Several hundred members of St. Susanna called for the pastor’s resignation after the revelation, stating that his failure to report the potential child sexual abuse material had “severely compromised” the parish’s confidence in him.
Stechschulte indicated in his resignation that he would be sent to another parish at some point. He wrote at the time that he would “step down as pastor, effective immediately, to be reassigned elsewhere in the archdiocese.”
The archdiocese declined to comment on the situation on Tuesday evening. Archdiocesan spokesman Mike Schafer told Cincinnati ABC affiliate WCPO last week that he “[could not] comment further as this is a personnel matter.”

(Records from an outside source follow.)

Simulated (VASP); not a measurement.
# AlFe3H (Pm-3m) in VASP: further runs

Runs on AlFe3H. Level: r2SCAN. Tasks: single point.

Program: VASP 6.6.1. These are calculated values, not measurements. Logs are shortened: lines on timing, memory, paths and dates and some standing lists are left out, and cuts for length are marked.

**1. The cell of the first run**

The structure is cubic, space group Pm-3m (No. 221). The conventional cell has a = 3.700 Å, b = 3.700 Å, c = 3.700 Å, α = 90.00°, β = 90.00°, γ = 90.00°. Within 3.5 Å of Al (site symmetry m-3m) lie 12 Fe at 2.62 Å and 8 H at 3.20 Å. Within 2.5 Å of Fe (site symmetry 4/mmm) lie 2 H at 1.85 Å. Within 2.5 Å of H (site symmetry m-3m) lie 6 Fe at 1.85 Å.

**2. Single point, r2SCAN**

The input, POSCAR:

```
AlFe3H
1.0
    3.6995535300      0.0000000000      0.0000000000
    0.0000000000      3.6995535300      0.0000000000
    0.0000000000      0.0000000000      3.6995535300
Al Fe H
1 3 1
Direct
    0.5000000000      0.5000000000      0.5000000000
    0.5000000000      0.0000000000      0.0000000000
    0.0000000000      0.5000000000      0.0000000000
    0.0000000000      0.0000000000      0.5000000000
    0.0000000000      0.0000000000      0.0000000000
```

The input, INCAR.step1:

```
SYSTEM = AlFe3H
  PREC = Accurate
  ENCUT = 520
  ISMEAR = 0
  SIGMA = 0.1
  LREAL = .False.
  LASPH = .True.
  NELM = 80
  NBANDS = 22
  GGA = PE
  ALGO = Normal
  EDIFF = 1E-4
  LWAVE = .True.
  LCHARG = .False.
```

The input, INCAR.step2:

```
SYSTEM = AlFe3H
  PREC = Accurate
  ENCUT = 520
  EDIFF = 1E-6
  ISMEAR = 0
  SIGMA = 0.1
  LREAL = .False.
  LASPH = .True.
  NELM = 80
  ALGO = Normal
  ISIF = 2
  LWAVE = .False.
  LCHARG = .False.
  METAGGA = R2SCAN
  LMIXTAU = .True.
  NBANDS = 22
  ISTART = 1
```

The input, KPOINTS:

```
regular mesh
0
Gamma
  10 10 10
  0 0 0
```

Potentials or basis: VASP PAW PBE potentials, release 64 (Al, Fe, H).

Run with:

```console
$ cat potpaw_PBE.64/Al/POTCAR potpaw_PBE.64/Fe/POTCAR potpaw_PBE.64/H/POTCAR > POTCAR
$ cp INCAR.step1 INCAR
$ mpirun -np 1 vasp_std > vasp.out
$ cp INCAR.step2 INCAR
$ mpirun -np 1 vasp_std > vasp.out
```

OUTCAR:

The revelation about Stechschulte destroying the hard drive came as part of a report by WCPO, which earlier this year published an extensive exposé on a yearslong controversy involving Dayton-area priest Father Tony Cutcher.
Cutcher left ministry in 2021 amid a scandal involving “hundreds of text messages he exchanged with a 14-year-old boy.”
Part of the report touched on the 2012 incident in which Stechschulte discovered “what looked like child pornography” on a computer at Holy Rosary Church in St. Marys, north of Dayton. Cutcher had previously served at that parish.
Deacon Marty Brown later told police he “took the hard drive out of the computer and destroyed it with a blow torch at the request of Stechschulte.”
The archdiocese confirmed to WCPO last week that Brown himself is presently on a leave of absence.
The family of parishes in which Stechschulte is serving comprises seven total churches located just a few miles from the Indiana border.
Parish families in the archdiocese are served by one or more parochial vicars as well as a pastor, the archdiocese says on its website.